This inspiring news comes to us from Gujarat, India.
San Francisco based Vivek Shah was at the most lucrative stage of his career in the Silicon Valley. However, in April 2016 he quit his job and returned to India with his wife Brinda who holds a Masters in printmaking.
Why did he do that you may ask?
He wanted to build a natural farm.
Living in San Francisco made Vivek aware of his surroundings. Being a full-time professional he could see how their lifestyle was veering towards becoming unhealthy due to their schedule. The couple tried to take charge of their health by learning to cook together. And one of their biggest struggles was that they didn’t know where the food was coming from.

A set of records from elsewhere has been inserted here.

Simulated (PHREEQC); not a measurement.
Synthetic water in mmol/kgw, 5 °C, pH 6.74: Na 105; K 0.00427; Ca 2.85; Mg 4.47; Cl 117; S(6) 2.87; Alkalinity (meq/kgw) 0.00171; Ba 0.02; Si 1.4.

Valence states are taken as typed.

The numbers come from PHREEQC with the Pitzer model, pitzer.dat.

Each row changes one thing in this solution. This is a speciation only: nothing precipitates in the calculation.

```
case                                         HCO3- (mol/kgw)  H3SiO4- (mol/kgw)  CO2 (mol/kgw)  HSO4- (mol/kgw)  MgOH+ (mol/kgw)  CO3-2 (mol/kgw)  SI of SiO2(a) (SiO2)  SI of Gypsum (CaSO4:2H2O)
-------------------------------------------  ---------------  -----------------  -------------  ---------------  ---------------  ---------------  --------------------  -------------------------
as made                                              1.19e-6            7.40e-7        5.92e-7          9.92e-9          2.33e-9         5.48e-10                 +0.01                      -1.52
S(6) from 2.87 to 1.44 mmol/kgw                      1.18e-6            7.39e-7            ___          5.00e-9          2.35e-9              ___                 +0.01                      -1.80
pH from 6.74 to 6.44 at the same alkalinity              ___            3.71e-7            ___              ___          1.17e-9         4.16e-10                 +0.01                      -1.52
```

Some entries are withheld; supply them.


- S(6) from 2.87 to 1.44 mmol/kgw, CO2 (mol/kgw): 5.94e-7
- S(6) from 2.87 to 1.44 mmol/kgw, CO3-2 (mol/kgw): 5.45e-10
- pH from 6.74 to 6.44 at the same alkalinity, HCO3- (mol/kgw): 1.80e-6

Residing in an area of tall fruit-bearing trees made Vivek nostalgic about his childhood when life was simpler. Vivek longed to go back to that time and with his wife wanted to grow their food. The couple embarked on a journey to learn the basics of permaculture in a state neighboring California. This trip strengthened their resolve to come back to India and set up their farm.
In 2016 the duo quit their jobs and returned to their home state Gujarat. There was no opposition to the couple’s plans. Their families were supportive of their choice and elated that they had decided to return.
Vivek says” We had no background in agriculture. But the course we did helped us immensely in understanding the various techniques we could adapt to build a natural and sustainable farm.” They started with their favorite fruit, mangoes.
The couple bought a 10 acre land on the outskirts of Nadiad, Central Gujarat to create a farm that would help them in becoming self-sustaining and also open up commercial operations.
So that is how Brindavan happened. From boosting soil fertility with techniques like green manuring and controlled grazing to the harvest of rainwater via pits and trenches, the couple practice techniques that help them utilize the resources on the farm to the maximum capacity.
They grow pearl millet, wheat, potatoes, moringa, bananas, papaya, Jamun, and even timber. The couple grows crops that range from commercial to semi-commercial. Trenches and pits are dug on 10 percent of the overall land so that every drop of rainwater can be harvested. This ensures that every good monsoon cycle can harvest 5-10 lakh liters of rainwater.
The plot is divided into seven different subplots all of which receive different organic treatments to revive as well as promote the growth of crops. Since the seven subplots grow different varieties, in the event of a pest attack on any one of the crop, the couple can recover because of a diverse ecosystem they have created on the farm.
There are three farmhands to maintain the daily work on the farm, there are bees, birds, insects, and even 7 beehives.
Vivek says “Global warming and climate change are not waiting for anyone. So do not let any second thoughts hold you back.”, as he signs off.